Simoes only had two days to let this news sink in before her grade was emailed to every single student in the current junior Nursing class.

“My initial thought was ‘Wow how could this happen to me,’” Simoes said. “The Dean had apologized to me many times and initially I was hurt and embarrassed it happened, but I didn’t realize the extent of how serious it was until hours later.”

Associate Professor Carol Epstein sent out an email greeting the students on Jan. 23 and accidentally attached an excel spreadsheet with certain student’s confidential information. A note was next to Simoe’s name stating that she did not pass the second attempt of the math test. Other students who encountered issues with their grades were listed, as well.

The following day, Simoes received an apology phone call from Rhonda Maneval, the Executive Associate Dean for Academic Nursing. She explained the situation, but refused to forward Simoes the email when she had asked.

“IT was contacted to determine if the email could be recalled; unfortunately, that option was not available,” Dr. Maneval said. “Dean Feldman sent an email to each affected student reiterating the University’s commitment to student privacy, stating the Nursing Program’s mission and goals, and thanking the students for the professionalism they demonstrated thus far.”

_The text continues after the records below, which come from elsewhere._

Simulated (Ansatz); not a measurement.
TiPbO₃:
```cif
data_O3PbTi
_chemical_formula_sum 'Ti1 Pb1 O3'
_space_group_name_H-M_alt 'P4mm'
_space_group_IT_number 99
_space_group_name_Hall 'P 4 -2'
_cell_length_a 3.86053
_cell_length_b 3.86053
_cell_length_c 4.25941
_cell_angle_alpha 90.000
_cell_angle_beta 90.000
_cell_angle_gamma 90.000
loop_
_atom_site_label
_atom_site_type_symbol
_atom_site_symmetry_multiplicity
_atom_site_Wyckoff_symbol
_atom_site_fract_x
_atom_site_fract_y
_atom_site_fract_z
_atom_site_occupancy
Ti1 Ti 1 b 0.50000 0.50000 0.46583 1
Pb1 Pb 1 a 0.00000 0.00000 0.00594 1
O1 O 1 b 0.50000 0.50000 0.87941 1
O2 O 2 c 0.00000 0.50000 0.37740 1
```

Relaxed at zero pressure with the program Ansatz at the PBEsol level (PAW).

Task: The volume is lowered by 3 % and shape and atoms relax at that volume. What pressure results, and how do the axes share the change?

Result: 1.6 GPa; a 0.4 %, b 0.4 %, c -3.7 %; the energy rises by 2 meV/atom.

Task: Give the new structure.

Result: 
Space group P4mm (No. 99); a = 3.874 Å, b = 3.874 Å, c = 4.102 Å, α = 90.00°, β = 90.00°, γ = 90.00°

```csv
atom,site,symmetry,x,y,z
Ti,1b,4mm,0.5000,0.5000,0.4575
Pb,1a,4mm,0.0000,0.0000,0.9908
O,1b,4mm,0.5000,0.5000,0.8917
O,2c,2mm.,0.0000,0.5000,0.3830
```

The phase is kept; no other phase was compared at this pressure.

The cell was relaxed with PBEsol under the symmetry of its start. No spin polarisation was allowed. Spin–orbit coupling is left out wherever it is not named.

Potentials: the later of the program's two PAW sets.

“My initial reaction was to ascertain the facts of the disclosure and the students affected, so that we could remediate the issue,” Dr. Maneval said.

Since the email contained confidential information, it is in violation of the Family Educational Rights and Privacy Act (FERPA).

“I was upset hearing that, considering my information was on that email and I don’t even get to see it,” Simoes said.

An apology email was also sent out to all of the students who received the initial email. Everyone was asked to delete the email with the excel sheet immediately and to not forward it to anyone else. Simoes, however, did not receive the apology email.

The apology email that was sent out to nursing students. Simoes didn’t receive either email and had a peer forward the apology to her.

Professor Epstein tried to prevent the situation by contacting IT to have them take down the email, but it was too late. Regardless of the mistake, Simoes admitted to having a positive relationship with Professor Epstein, who tried to help her throughout the duration of the semester.

Simoes met with Dean Maneval to discuss the situation and she was able to view part of the initial email.

“I am very pleased by the response of our students who have responded with the professionalism and courtesy that is a hallmark of the Lienhard School of Nursing,” Dr. Maneval said.

Simoes will continue to study nursing for this next academic year and catch up on the two junior level courses. This semester, she is focusing on her psychology minor and taking health science courses.

Professor Epstein was contacted to comment on the situation with no response.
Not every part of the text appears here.